When Mrs Ansel sent the charger back to Acer, the company claimed it had received the wrong one, and charged her for a replacement
I bought an Acer laptop in September 2011 from a company called Box.co.uk. The charger no longer works and when I contacted Box, the company told me to contact Acer. Acer wants to charge £68 for replacing the charger because it claims I had not sent the right one back.
Mrs Ansel said her 12-month Acer warranty covered her charger so there are two ways she can try to seek redress.
She must prove she sent back the charger that was supplied by Box. If Acer is wrong and the charger is the correct one for the laptop, under the Sale and Supply of Goods to Consumers Regulations 2002, Acer has to replace or repair it under its warranty.
If, however, Box sent the wrong charger and Acer can prove this, it must give this proof to Mrs Ansel. She can make a claim against Box under the Sale of Goods Act as the goods are ‘not as described’.
Mrs Ansell’s problem is to prove that the charger she sent to Acer is the one that Box included with the laptop. Acer said it was contacting Box about this matter. However we have advised her to get written confirmation herself from Box that it had supplied the right charger. She can then approach Acer with this proof.

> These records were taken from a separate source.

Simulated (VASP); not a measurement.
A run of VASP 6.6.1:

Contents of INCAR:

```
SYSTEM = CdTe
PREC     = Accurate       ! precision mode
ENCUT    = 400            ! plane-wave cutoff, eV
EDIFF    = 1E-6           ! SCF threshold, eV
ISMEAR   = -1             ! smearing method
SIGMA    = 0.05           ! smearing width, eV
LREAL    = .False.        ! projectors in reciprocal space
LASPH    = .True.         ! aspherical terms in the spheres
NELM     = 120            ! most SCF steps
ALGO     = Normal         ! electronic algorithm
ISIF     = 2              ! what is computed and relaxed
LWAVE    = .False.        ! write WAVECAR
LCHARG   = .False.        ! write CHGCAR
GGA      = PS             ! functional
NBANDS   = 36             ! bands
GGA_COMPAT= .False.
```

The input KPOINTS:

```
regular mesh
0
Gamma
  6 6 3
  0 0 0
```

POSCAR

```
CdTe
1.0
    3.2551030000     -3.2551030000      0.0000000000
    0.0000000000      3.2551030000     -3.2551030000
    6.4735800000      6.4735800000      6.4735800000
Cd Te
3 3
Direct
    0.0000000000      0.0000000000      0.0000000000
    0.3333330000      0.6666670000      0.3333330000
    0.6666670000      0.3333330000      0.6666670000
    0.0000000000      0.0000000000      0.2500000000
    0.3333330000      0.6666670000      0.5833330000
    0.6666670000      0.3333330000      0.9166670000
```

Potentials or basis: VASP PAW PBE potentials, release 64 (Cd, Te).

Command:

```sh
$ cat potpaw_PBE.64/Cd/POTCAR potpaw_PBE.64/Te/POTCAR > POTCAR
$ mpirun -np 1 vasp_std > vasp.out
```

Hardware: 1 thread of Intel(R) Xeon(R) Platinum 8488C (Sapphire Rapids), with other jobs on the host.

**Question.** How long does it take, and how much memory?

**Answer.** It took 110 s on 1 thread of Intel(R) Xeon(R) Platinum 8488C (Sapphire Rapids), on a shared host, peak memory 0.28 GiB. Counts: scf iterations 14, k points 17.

If Box will not provide confirmation, this will be in her favour if she takes the claim forward, as it must disclose relevant information if there is a dispute. Mrs Ansel must also retrieve the charger from Acer to help with her case against Box.
She can then consider her next steps, which could involve the small-claims court if she wished to go this far. Hopefully writing to either company involved will produce a compromise.